When I have heard the term “defending my faith” in the past it has been applied to apologetics, a knowing of the Word of God in such a manner that you can argue it. I am not opposing that definition but there is additional definition to “defending your faith”.
I have recently been reminded of the many times I have walked in fear. Honestly, they are like the grains of sand on a seashore. My life has been filled with fear, from the first abusive memories of my youth to scattered moments of this very day. Fear presents itself constantly, like the relentless bully on the block that demands your lunch money before he will allow you to pass. We have a choice to step toward fear and pay the bully, but he will never let us pass! We can turn our backs on him or throat punch him, cutting off the wind beneath his words, stepping over him as he diminishs to the squawking runt that he truly is. We have daily opportunity to choose faith, to “defend our faith” with our actions and choices, as well as our words. I would compare fear to temptations. It is not a sin to be tempted. We have a choice when temptation presents itself. We have that same choice when fear presents itself.
The moments that I choose fear, I walk as a prodigal, squandering my inheritance of faith, prostituting a portion of The Body of Christ in exchange for the folly of vain imaginations, for the fleeting pleasure of self pity, with the meager compensation of acceptance and conformity in this world. We support the co-dependant habits of others by tickling the ears of those that believe they have need to hear our woes, which in turn reduces the valiancy of their walk, leaving them with a false definition of their worth and their calling.
I wonder how many people questioned Jesus’ authority and calling in the town of His youth? I can’t imagine that He was fearful of their fiery words, or that His foundation was rattled as their doubts and speculations were hurled at Him and fell at His feet. I can only imagine the mocking that Jesus could have endured, even as a toddler, as he was learning to walk and talk. There were the questioning faces of onlookers who were trying to have faith that He was their Savior or prove that He was not. Glances shifted to words of disbelief and accusation but still would not have hindered Him as he was learning to walk or talk because His eyes were only on The Father. Some wanted to believe what the prophets had spoken but the fears within caused their eyes to focus on the immaturity of His natural process of learning to walk one step at a time, causing those close, in His home town, to look more upon their fears and disbelief than on His calling. The God of this universe put Himself in the position to be ridiculed, to be judged harshly, to be in a fish bowl for others to watch as He matured in His humble human state, the state that He chose! His humility leaves me undone and in awe. His love for us is immeasurable. His sacrifice will never be matched! He is my endearing example of how we are to serve one another. He did not do anything that He did not see the Father do or hear the Father say. To love like this is my great commission!

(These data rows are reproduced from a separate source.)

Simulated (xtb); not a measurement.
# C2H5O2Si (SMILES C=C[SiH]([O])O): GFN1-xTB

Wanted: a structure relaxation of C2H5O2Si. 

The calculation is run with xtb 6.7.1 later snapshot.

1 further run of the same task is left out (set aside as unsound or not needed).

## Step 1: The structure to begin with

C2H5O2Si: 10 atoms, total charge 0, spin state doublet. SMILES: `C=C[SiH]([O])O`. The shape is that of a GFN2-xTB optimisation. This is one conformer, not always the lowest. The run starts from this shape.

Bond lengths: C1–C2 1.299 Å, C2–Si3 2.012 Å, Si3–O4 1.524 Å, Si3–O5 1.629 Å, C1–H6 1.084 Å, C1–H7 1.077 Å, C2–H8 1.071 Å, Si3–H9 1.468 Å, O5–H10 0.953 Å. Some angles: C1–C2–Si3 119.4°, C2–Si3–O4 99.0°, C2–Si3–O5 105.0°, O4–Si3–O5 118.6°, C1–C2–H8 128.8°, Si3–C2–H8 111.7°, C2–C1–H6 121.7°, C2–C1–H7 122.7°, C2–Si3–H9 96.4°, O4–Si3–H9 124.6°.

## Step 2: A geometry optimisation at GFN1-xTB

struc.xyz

If Samuel continued to grow in stature and in favor with the LORD and with people (1 Samuel 2:26) and If Jesus grew in favor with God and man (Luke 2:52) then we have permission to do the same. By Jesus leading a sinless life and “growing” throughout his life, then we need to allow each other to grow and mature without assuming it is sin. I believe we can walk away from those scriptures knowing that immaturity isn’t sin and give grace to grow in this walk. What freedom!
We will always have people in our lives that remind us of our yesterdays, of when we fell when we were learning to walk and of the broken words spoken when we were learning to talk. We will always have people in our lives that freely share their pseudo-counsel that falsely validates their own worth, in their own eyes. But my God calls out my tomorrows! My God pours grace over me like warm honey that puts me in a state of peaceful rest and surrender to Him. His Love pours over those grains of sand, washing away the abrasive fears and the failures of my yesterdays that, could otherwise, hinder me from walking boldly and uprightly in my tomorrows.
Though others may look at my yesterdays, I will look at my tomorrows and at the tomorrows of others. On the days when I feel that annoying sand between my toes, I pray that I will recognize the need to humbly receive the foot washing of redemption that has already been poured over my yesterdays, as well as my tomorrows. I will trust The Father today! I believe these are the actions of a warrior. Actually, these are the actions of a fierce warrior! I am sending out a war cry!
I am calling out YOUR tomorrows!
One thought on “Calling Out Your Tomorrows!”
So true, Cindy. Your blog really challenges me to think before I speak. If my intention is for your pity for me, then I won’t grow. If my intention is counsel of a friend after I have hashed through the process, then I am ready to recieve direction. I remember wanting everyone’s attention on my pain in my 20’s, until I had a good talk with my sister about manipulation. She said, “If you say anything that tries to force anyone to feel a certain way, that is manipulation.” I appreciate your heart. I love your writing. You are truly gifted and in tune with Papa!